As we would expect, uncertainty in function space decreases significantly as additional context points are introduced. Furthermore, we observe an interesting change in predictions once context points two and three are introduced (blue and orange lines). The mean prediction of the model increases noticeably, indicating that the agent being evaluated performs superior to the mean agent encountered during pretraining.
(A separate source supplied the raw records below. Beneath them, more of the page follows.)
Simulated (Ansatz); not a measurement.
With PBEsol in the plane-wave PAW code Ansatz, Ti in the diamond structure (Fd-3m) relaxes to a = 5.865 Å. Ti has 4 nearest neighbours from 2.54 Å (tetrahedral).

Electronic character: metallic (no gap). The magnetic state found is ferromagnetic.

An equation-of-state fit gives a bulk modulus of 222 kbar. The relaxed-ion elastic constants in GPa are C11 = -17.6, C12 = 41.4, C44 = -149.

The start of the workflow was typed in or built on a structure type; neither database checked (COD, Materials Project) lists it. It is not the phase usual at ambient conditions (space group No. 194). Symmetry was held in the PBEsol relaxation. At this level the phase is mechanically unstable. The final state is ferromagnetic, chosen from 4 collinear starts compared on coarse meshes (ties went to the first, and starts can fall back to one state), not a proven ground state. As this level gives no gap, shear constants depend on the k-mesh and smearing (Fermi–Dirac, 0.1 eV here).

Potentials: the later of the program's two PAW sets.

Showing the advantage of pretraining our method, we illustrate episode reward predictions on maps given small context sets in Figure 2(a). Note that the model has learned to assign higher scores to points closer to the starting location taking into account obstacles, without any explicitly defined distance metric provided. Thus, predictions incorporate this valuable prior information and are fairly close to the ground truth after a single observation. Indeed, subsequently added points appear to be mainly adjusting the scale of the predicted reward and the relative ordering of low-reward points.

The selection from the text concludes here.